News and the international reviews of the recently held CFW 2008 has hit the press, websites and silver screens around the world, and quite surprisingly, the New York Times’ is among the earliest to have posted reports on the internet. Hailed by the Times as a major success, Caribbean Fashion Week is featured in ‘The Moment’, a daily review of art, fashion and design. Lifestyle writer Vivien Goldman raves and gushes at the near 50 designers including Jamaica’s Barry Moncrieffe, the UK’s Gavin Douglas, Africa’s Deola Sagoe and the American rapper/actress Eve, who showed their collections at the region’s biggest and most respected fashion extravaganza in Jamrock’s metropolitan hub earlier this month.

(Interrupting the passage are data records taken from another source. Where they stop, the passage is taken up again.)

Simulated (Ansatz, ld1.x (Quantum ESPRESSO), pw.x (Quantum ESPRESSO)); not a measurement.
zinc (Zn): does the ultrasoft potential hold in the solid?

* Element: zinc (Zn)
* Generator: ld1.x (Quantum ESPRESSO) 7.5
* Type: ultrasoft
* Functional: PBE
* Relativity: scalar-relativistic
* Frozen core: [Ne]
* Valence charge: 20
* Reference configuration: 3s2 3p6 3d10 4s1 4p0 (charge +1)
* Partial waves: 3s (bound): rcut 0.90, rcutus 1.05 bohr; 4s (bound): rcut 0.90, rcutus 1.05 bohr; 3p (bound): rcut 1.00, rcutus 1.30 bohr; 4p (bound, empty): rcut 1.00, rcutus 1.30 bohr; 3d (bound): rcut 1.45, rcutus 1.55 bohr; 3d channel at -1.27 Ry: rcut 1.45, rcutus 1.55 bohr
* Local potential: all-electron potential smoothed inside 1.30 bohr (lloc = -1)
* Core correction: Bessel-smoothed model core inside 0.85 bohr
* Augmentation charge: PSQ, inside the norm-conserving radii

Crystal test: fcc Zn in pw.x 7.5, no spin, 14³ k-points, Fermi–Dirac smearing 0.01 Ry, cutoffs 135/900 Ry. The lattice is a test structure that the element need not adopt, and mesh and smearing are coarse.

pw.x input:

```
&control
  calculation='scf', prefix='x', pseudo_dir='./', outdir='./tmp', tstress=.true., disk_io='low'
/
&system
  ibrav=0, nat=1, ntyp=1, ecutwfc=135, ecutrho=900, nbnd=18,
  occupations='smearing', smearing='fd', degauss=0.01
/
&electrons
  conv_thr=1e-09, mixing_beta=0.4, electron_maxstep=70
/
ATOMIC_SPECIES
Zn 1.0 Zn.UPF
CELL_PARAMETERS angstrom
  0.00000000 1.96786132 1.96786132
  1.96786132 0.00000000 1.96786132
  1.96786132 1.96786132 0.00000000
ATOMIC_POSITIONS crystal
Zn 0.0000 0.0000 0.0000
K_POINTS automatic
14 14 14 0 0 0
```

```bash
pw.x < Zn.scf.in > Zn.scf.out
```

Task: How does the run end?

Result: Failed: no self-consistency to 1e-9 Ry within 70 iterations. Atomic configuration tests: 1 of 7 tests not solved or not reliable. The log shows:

The world’s fashion press was definitely attuned to the ‘pulse’ of fashion and style at CFW 08 and for Goldman, it was the local and regional designers including Guadeloupe’s Denis Devaed who gave “a stunning presentation of sultry jungle satin evening gowns and crinolines” and Jamaica’s Mutamba “flowing hand-painted robes that honed rasta chic” who earned top marks in her book. The Trinidad and Tobago delegation also stole a lot of the attention: “Its two grandes dames — the minimalist Meiling and the glam couturière Claudia Pegus were awarded CFW honors for their craft and quite rightly so…The Cloth, another T&T label designed by Robert Young, also had people talking. Cinched by nifty “tush corsets,” Young’s shapely white on white layers, sparked with primary colors, segued into crimson linen frocks and a rainbow print puffball cocktail dress.”
This year’s CFW was heavily oversubscribed, collections paraded down the catwalk, with each outfit exuding elements of Caribbean design, fashion and street style. All around, bright neon colors were in full bloom as well as the eye-popping prints. The moods shifted constantly among the sixteen or so designers who showed each night, who combined a wide spectrum of regional and international influences with voluptuous Caribbean energy. According to Goldman, “denims and African Prints were mastered by Nigeria’s Nkwo and Brooklyn’s Rebel, who stacked different African prints into tiered tent dresses” while African Connection designed by Gary Codner, “showed his signature on-point tailoring but also offered abbreviated, pimp-collared, leather jackets.”
“Paris and Milan no have nothing over we! Jamaica run t’ings!” writes NY Times’ Goldman, was the refrain among the thousands who attended each night. Government officials and “A” list film and music celebs, including actress Nia Long, r & b star Mashonda, actress Vanessa Williams and rapper / actress Eve, turned out over the three days of the event. The Pulse stars – Jaunel, Gaye, Carla, Oraine, Khalil, Nell, Jeneil, Shevolee, Nicole, Kimanee, Sunna and Nadine were also lauded by Goldman, “CFW is a rarity in that it shows no signs of androgyny. Yanking up their bold Yardmanstyle t-shirts, the Jamaican male models flashed physiques that caused mass hysteria in the audience. And the heavenly bodies of the vari-hued Nubian catwalk beauties appeared to be toned and silicone-free”. She additionally congratulates Pulse Star Jeneil Williams for her recent selection for Italian Vogue (a special issue on black models to be published in July), “Jeneil Williams is among the few blacks breaking the current color bar in American fashion”
In closing her review, Goldman made a call to the deft Caribbean Designers to expand their market, a cause which was explored at CFW 08 in the form of the Caribbean Fashion Industry Forum, convened by Pulse, organizers of CFW. The Forum (CAFIF) is an initiative which explored the viability of the Caribbean fashion industry as an international business opportunity, to be pursued from a regional perspective. Industry professionals including designers and manufacturers met and signed off on the “Declaration of Kingston”, an action plan and ‘road map’ towards implementing needed initiatives. CFW 08 therefore proved not only to be a star studded aesthetic event, but also one that saw a deepening of important business realities, giving the event an even clearer sense of purpose.